Now, clearly that extra medal wasn't going to be able to get me all juiced up to train for two half marathons all in itself. No. I'd need some real dedication and motivation for that.

Which is where my other inspiration for running these two big races came from. Things like avoiding The Fatness and getting in good backpacking shape and just trying to motivate myself to keep running on a regular basis - stuff like that. Stuff that makes sense to people without the giant gaping character flaw that I believe some folks call Pride or Vainglory or Vanity or the lack of modesty or whathaveyou.

Thankfully, I don't concern myself with biblical classifications, so I'm not too concerned with descending into the pits of hell because I earned an extra finisher's medal which, dontchaknow, sits with the others collecting dust on my bookshelf in all of its anti-climatic glory.

So, truth be told, I held that extra medal out there as a nice icing on the inspiration cake, so to speak, and didn't really tie much of my motivation to it.

And I'm pretty glad I didn't because when it showed up in the mail, I just plain laughed.

Talk about your anti-climatic moments.

I guess it can't be all engraved placards and bowing townfolk.

Yes, in a plain brown paper envelope, much like one would expect to accompany a lustful type of adult internet order or black-market Cialis, arrived my series medal and a scrap of paper the size of a standard Post-it declaring a trite little congratulations.

Now, having run only two half marathons and not, say seven marathons to become a Rock Legend or some such nonsense, it wasn't that much of a diss. I already had my two finisher's medals and a PR gained on my first hilly half marathon course. BUT, this pithy little package had me laughing pretty hard.

And I was really glad that I'd done all that training and running and sweating and not drinking on Friday nights before my long training runs and all that other shit for reasons other than this. Because if I had done it all for this scrap of paper and sketch package then WHOA would I have been sad.

Though, one has to hope that they put a little more spice and excitement into awards going to people who've run, like, 180+ miles after paying those incredible registration fees, but who really knows.

Anyway, I just thought I'd share that moment of "Don't do shit for stupid reasons" with you all because this was really one of those moments that brought it home for me and made me glad I was running for fear of Fatness and making my 2008 running self look slow rather than for the glory of a handsomely presented award declaring my greatness.

Phew. Dodged that shame bullet pretty narrowly, now didn't I?

Friday, November 20, 2009

A winter garden after all

So, remember when I said that I wasn't doing a winter garden this year?

Yeah, I vaguely remember that, too. Which means that I'm declaring myself an official liar right here, right now.

Honesty! I'm all about it!

Sort of.

Anyway, this time it's not 100% my fault because I did not have the intention of growing a winter garden, so didn't go down the Adopt a Crop road to having you guys vote for crops because I wasn't going to do it.

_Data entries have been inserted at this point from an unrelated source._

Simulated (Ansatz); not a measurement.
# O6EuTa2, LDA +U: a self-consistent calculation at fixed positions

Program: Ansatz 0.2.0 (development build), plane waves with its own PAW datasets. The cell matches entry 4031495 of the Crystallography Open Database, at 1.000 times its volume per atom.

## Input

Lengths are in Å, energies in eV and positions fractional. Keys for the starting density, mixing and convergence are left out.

I was just going to throw some fava beans in the ground with the intention of turning them under come spring time and then TEE DAH winter would be over and we'd be back to losing our shit over tomatoes, which is how I prefer to live anyway.

But no, my dear, dear friend Elke, who was 100% more motivated to winter garden than I was, went to a fabulous class, planted some fabulous seeds and then sent me a fabulous email to see if I would be interested in adopting some of her fabulous seedlings.

There was absolutely no way I could NOT adopt them - that would have been rude. I know you agree.

Then there was the case of Shopping Without a Short-Term Memory that occurred sometime late in the summer which resulted in my receiving delivery of some garlic. And then some beans. And then some nasturtium which I won't be able to plant until springtime so who knows what the hot rush to order them was all about. And then the grass plugs and 800 wildflower bulbs. OH! And that Siskiyou gaura I ordered on a whim when a Burpee email arrived in my inbox as though it was created for me personally since the only image it contained was one of the only plant I was coveting yet not finding at my local nursery.

The fact that I managed to order all those things and then forget so magnificently about their forthcoming is frankly a little disturbing. Imagine what nonsense we have to look forward to closer to the holidays! I may have already done my Christmas shopping for all I know!

If only.

Anyway, I'm all about coming clean today, so I will show you the little green tinies currently living on strongly in my garden.

I will say, though, that these are photos from the day of planting and don't accurately represent how closely I planted the broccolini over the garlic because now I have green garlic stems weaving their way up through the broccolini leaves.

Will this be bad? No idea. But it will be, regardless.

Clockwise from left: Purple kohlrabi, broccolini, leeks, shelling peas, garlic

I also realize that these are not good photos, but they're what I've got for now and I don't really like posting about new plants without photos and I couldn't go one more second without posting about this garden I wasn't going to grow, so there you go.

I will, however, be documenting via photograph, the ridiculously crappy job I did of spacing the plants in this bed because you'll laugh. Hopefully with me rather than at me, but I'll take it either way.

It has been foretold that the broccolini will taste of garlic, but we shall see.

Thursday, November 19, 2009

My Crazy has a uniform

Dear Donk,

I got something totally amusing in the mail yesterday, which I think you'll appreciate in its irony, but we'll go into that another time. For today, let's look at my amusing scarf.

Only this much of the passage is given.